With an installation, the very air is complicit in the act of art-making. A space, occupied, is filled with intention. And what could be more site-specific and time-based than a roomful of weather?
Sol Hashemi and Jason Hirata installed a fog machine as part of their exhibition
Please Stand By; Stand By Me at Punch Gallery this past March. Graduates of the
University of Washington Art Department’s inaugural honors program in 2009,
Hashemi and Hirata, both students of photography, have been collaborating
since they met four years ago. This past summer, the pair was invited to use a shed
belonging to Eric Fredericksen (Western Bridge) and Betsey Brock (Henry Art
Gallery), where they hosted appointment-only art installations/performances in the
unconventional space. Previously, the two collaborated in a studio shared with
other UW photographers, and, in 2008, they mounted their first collaborative exhibit,
First Show, sited in Storage Room, a converted storage room/gallery space in the
basement of the UW Art Building.
“I was in a frat,” Hashemi smiled, “and I did the lighting for parties, really as an
excuse to buy lasers and fog machines and work with those. I was really drawn to
these objects, these mediums for making parties or events happen.” He described
these tools as building blocks for visual culture.

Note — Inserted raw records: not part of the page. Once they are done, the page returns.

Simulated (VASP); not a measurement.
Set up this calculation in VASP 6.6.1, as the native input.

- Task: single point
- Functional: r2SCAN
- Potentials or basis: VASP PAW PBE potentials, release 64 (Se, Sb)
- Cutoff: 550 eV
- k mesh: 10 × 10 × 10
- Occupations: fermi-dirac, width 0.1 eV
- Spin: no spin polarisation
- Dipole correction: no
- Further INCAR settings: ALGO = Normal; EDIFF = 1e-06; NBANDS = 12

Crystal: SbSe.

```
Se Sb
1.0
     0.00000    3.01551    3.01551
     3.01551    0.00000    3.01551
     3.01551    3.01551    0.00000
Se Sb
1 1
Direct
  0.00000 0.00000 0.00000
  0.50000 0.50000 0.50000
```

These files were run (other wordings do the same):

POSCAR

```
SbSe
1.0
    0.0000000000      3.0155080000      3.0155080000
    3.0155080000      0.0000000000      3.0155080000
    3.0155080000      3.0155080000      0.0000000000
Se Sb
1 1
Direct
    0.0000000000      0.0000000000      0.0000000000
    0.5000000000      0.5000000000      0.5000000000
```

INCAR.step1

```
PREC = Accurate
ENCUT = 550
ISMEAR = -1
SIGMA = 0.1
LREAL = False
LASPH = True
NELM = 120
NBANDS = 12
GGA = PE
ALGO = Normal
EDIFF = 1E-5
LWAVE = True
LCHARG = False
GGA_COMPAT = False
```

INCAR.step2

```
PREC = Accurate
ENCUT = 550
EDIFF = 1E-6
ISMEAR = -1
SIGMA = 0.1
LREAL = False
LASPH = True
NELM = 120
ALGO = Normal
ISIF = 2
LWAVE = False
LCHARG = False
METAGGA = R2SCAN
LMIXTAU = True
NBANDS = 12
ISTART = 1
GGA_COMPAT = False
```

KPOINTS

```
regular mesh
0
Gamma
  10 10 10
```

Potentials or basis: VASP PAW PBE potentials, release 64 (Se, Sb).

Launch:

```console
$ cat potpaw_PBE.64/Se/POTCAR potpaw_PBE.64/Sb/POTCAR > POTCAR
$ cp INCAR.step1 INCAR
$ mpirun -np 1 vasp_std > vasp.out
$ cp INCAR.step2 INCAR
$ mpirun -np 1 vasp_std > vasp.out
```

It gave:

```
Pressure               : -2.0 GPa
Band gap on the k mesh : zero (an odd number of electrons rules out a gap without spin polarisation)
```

“We would do whatever we do in the world,” explained Hirata, “and use it in our art.”
“It was a prepackaged product,” Hashemi said of the fog machine that became an
integral part of the Punch exhibit. “It’s a commodity that has an actual experience,”
Hashemi continued, “as a product in this world.” During the exhibition, the compact,
metal-skinned, one-foot square, black box sat in the center of the gallery’s unfinished
cement floor. Its title: “Fog Machine To Be Activated at 9pm Tonight.” This off-the-shelf
commercial object was something you’d see at a club, a branded entity: the American
DJ fog machine.
“It has two states,” Hashemi explained, “During the day it acts as sort of a static
thing. People would come in and they would be aware of the act that would happen
a few hours later. They are standing in the space thinking of how it will look in the
near future, as something they can come back to.” In its passive state, the fog machine
served as an object for the imagination, a trigger for memory as well as an occupier
of the future. The dormant black box told its own story by bringing up the issue of
time and by suggesting an alternate reality.
That imagined future, formed from one’s experience with naturally occurring fog,
wasn’t quite what the returning visitor would experience. Generally, fog involves
movement; either the fog itself drifts, or you travel through it. Perhaps you’ve driven
through a misty patch on an evening excursion. Maybe you experienced a brief wash
of whiteness, and then it dissipated; you came out the other side, and your view of
the road was returned to you.
But in Punch Gallery, the fog-soaked air was contained and lit. At the appointed time,
the artists created a manufactured experiment in perception. The fog machine filled
the gallery with billowing clouds of glycol-infused molecules. “We turned all the lights
on in the space,” Hashemi explained. “It was completely white. It made the room feel
brighter. You couldn’t see around you, only four or five feet in any direction.” The
transition from switch-on to complete whiteout spanned a mere five minutes.
Like the artists, visitors experienced an open-eyed blindness. “We were interested
in that optical quality of the space,” Hirata said, “and wanted to work with that.”
During the monthlong exhibition, Hashemi and Hirata spent Thursday, Friday and
Saturday nights at Punch (every day the gallery was open), outfitted against the cold
in full-body down suits, arranging and rearranging light sculptures in the window.
The artists performed at 9 PM, when the darkness outside enhanced their light
play; they slept inside their installation, as well. Long tubes of neon and swirls of
incandescent light played in the fog and off each other in that artificially-filled space.
In a very literal sense, the atmosphere of the gallery was pushed out and replaced by
a false material, a material that gave false impressions.
When the room was completely fog-filled, Hashemi and Hirata would turn off the
machine, and the gallery would become a silent, rectangular cloud. Every so often,
the artists would open the gallery door and allow their manufactured weather system
to escape. “Fog would barrel out of the doorway,” Hashemi explained. “It would be
swept right out and go straight up.”
In addition to its disorienting visual effects, the fog possessed a sound and a smell
— the sound of the machine’s pumping engine, accompanied by a chemical-laden
scent — and it was not easy to breathe. The artists offered surgical masks to visitors
and wore respirators themselves. (They say they’ve suffered no ill effects, though
California regulates the Black Label brand “fog juice” as a potential carcinogen.)
Most notable was the fact that the machine-generated weather confounded the
artists’ ability to get their physical bearings—the fog scrambled their spatial
orientation. “Because of that limited visibility, it opened up the space,” Hirata said.
“I would go around the gallery to get to something that was right next to me. It
made the space feel really, really large.” A roomful of manufactured weather and
perception was turned on its head.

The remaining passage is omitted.